I'm having a series in a DataFrame where it is in object format but I want to loop each row and add values to a single list without a list of lists.
df['Fruits']
index Fruits
0 ['banana']
1 ['apple','grapes(imported,us)','mango']
2 ['apple']
3 ['mango','grapes(imported,US)','pears(imported,NZ)']
4 ['mango']
dtype: object
fruits_list = []
for i in df['Fruits']:
fruits_list.append(i)
Expected Output:
fruits_list = ['banana', 'apple','grapes(imported,us)','mango', 'apple', 'mango','grapes(imported,US)','pears(imported,NZ)', 'mango']
CodePudding user response:
Why was your data in this format to begin with? What you had were strings, not lists of strings:
In [2]: for item in df["Fruits"]:
...: print(type(item), item)
...:
<class 'str'> ['banana']
<class 'str'> ['apple','grapes(imported,us)','mango']
<class 'str'> ['apple']
<class 'str'> ['mango','grapes(imported,US)','pears(imported,NZ)']
<class 'str'> ['mango']
So you can use ast.literal_eval()
to convert these strings to lists of strings, and then use list.extend()
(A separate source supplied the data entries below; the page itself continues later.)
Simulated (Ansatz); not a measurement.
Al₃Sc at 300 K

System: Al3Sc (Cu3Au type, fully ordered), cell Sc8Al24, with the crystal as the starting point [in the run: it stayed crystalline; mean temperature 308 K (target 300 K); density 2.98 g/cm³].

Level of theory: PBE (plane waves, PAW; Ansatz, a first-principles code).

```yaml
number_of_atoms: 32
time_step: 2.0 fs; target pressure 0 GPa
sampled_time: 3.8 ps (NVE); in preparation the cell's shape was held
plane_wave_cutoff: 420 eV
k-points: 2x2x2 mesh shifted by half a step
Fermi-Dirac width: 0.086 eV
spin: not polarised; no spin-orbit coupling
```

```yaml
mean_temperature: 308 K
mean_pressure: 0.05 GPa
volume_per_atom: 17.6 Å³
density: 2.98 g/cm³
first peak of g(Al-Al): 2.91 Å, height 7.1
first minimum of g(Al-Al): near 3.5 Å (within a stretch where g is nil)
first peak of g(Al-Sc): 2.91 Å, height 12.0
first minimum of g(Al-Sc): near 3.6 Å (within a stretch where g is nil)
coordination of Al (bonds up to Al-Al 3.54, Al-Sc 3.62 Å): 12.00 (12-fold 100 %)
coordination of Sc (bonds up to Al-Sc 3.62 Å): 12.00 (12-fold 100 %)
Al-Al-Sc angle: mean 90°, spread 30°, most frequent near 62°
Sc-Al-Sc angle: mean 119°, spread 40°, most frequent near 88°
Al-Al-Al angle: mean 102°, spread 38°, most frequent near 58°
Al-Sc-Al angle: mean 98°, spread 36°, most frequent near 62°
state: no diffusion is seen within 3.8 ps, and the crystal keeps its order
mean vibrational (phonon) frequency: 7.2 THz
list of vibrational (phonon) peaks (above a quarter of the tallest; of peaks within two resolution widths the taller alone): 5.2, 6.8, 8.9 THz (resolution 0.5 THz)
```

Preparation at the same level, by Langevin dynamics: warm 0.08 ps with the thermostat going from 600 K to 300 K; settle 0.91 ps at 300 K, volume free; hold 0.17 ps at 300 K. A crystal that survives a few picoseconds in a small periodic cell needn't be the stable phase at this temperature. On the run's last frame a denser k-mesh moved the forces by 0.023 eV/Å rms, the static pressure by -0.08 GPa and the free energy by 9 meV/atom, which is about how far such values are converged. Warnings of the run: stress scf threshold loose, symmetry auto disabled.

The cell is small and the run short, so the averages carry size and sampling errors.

to obtain a flattened list of all the items:
In [3]: import ast
In [4]: fruits = []
...: for item in df["Fruits"]:
...: fruits.extend(ast.literal_eval(item))
...:
In [5]: fruits
Out[5]:
['banana',
'apple',
'grapes(imported,us)',
'mango',
'apple',
'mango',
'grapes(imported,US)',
'pears(imported,NZ)',
'mango']
CodePudding user response:
Using and summarizing the following answer: How to make a flat list of lists.
Setup:
df = pd.DataFrame({"Fruits": [['banana'], ['apple','grapes(imported,us)','mango'], ['apple'], ['mango','grapes(imported,US)','pears(imported,NZ)'], ['mango']]})
I suggest two options:
Option 1 for small data sets ~10 elements:
sum(df['Fruits'], [])
Option 2 for larger data sets > 10 elements:
from itertools import chain
chain.from_iterable(df['Fruits'])
Output:
['banana',
'apple',
'grapes(imported,us)',
'mango',
'apple',
'mango',
'grapes(imported,US)',
'pears(imported,NZ)',
'mango']